Why XML?

Why XML?

[note: paragraphs reformatted to fit on slide]

To: "Pete Cordell" <pete@tech-know-ware.com>, <confctrl@ISI.EDU>
Subject: RE: [sdp-ng] Encoding SDPng messages using UMF
From: "Christian Huitema" <huitema@windows.microsoft.com>
Date: Fri, 8 Jun 2001 09:39:27 -0700
Sender: owner-confctrl@ISI.EDU
Thread-Index: AcDvP1amHX72K047Suy+kTYzoya+iAA+DJxA
Thread-Topic: [sdp-ng] Encoding SDPng messages using UMF

 

If, at this date and time, you want to not use XML, then you need an extremely strong case. XML is well understood, there are many support tools, and many more are in development. The W3C is producing a schema description language which is considered adequate for many business applications, many of which are way more complex than SDP.

The talks about ASN.1 are just that -- talks. The only possible advantage of ASN.1 is the size of the messages, but even that is debatable. On the other hand, the cost is very well known: you need specialized parsers and libraries, you cannot easily use text tools for debugging or monitoring purposes, and the syntax is hard to understand and a pain to extend. Most of the proponents of ASN.1 actually propose some variation of it, which is even worse, since it would require even more specific tools.

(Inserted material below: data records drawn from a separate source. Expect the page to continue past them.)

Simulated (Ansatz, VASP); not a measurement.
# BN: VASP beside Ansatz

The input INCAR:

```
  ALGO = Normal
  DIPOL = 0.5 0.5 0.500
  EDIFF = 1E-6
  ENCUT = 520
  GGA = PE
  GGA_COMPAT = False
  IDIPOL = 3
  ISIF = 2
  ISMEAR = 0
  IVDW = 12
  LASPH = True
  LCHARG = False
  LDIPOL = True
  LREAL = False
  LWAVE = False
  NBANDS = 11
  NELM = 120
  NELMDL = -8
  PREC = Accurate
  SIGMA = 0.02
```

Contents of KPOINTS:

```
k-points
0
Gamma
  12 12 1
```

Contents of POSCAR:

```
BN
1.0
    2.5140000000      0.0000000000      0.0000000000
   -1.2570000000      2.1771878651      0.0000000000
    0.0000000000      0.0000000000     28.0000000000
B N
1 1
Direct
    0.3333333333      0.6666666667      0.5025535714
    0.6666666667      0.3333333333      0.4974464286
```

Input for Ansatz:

The main inconvenient of XML is that it can be bulky. I am not convinced that this is an actual problem: SDP is used for describing multimedia sessions, that normally last a few minutes and carry at a minimum several tens of kilobytes of media; the media stream dwarfs the signaling stream by orders of magnitude. If it is an actual problem, then we can indeed use compression. In fact, we can safely assume that other applications will be hurt before us, and that we will get generic XML compression tools sooner or later. All in all, that should not be a big problem.

Let’s not be silly. Just pick XML.

-- Christian Huitema

http://bmrc.berkeley.edu/mhonarc/openmash-developers/msg00315.html Links to an external site.


Transcript

[slide204] So the first question is, why XML? And Christian Huitema, one of the people behind IPv6 said basically, hey, it's maybe inconvenient, but it's really easy to read, and it's much better than ASN.1. ASN.1 is a machine description for machine readable messages for binary, and ASN.1 is used to specify H.323.